I have a collection made like this
[
{timestamp: xxx, type:'start'},
{timestamp: xxx, type:'log'},
{timestamp: xxx, type:'log'},
{timestamp: xxx, type:'log'},
{timestamp: xxx, type:'start'},
{timestamp: xxx, type:'log'},
{timestamp: xxx, type:'log'}
]
how do I aggregate the start event and the log event until but not including the next start?
the result should be something like this something like this
{
events:[
{timestamp: xxx, type:'start'},
{timestamp: xxx, type:'log'},
{timestamp: xxx, type:'log'},
{timestamp: xxx, type:'log'}
]
},
{
events:[
{timestamp: xxx, type:'start'},
{timestamp: xxx, type:'log'},
{timestamp: xxx, type:'log'}
]
}
Assumption: the timestamp field is "sortable" type
You can use $setWindowFields
to compute "grouping" for the events. The idea is to find the max timestamp with start
in the window range of [unbounded, current]

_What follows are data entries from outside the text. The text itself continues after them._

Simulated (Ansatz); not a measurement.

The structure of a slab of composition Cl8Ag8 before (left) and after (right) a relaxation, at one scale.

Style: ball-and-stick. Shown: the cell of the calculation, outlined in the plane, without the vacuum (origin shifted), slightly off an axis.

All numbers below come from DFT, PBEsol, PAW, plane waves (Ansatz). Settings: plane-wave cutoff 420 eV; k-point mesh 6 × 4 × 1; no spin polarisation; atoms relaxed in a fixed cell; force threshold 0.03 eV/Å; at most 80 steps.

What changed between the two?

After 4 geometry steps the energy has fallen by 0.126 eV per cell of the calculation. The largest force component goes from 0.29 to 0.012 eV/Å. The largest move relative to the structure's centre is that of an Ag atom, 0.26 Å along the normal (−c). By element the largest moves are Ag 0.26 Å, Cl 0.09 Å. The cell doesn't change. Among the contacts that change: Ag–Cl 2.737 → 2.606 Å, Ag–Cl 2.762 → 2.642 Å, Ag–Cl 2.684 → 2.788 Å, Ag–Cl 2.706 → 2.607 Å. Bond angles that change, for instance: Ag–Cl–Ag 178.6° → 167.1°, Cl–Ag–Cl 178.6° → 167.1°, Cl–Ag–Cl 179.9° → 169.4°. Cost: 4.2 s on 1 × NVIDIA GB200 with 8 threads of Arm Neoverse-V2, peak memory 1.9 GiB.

(i.e. find in the documents before and in current document with a $max
). After computing the "grouping", just do a simple $group
to put the events together in an array.
db.collection.aggregate([
{
"$setWindowFields": {
"sortBy": {
"timestamp": 1
},
"output": {
"grouping": {
"$max": {
"$cond": {
"if": {
"$eq": [
"$type",
"start"
]
},
"then": "$timestamp",
"else": -1
}
},
"window": {
"documents": [
"unbounded",
"current"
]
}
}
}
}
},
{
"$group": {
_id: "$grouping",
events: {
$push: {
timestamp: "$timestamp",
type: "$type"
}
}
}
}
])
P.S. Your expected result form may suffer from MongoDB 16MB document size if a single grouping contains too many records.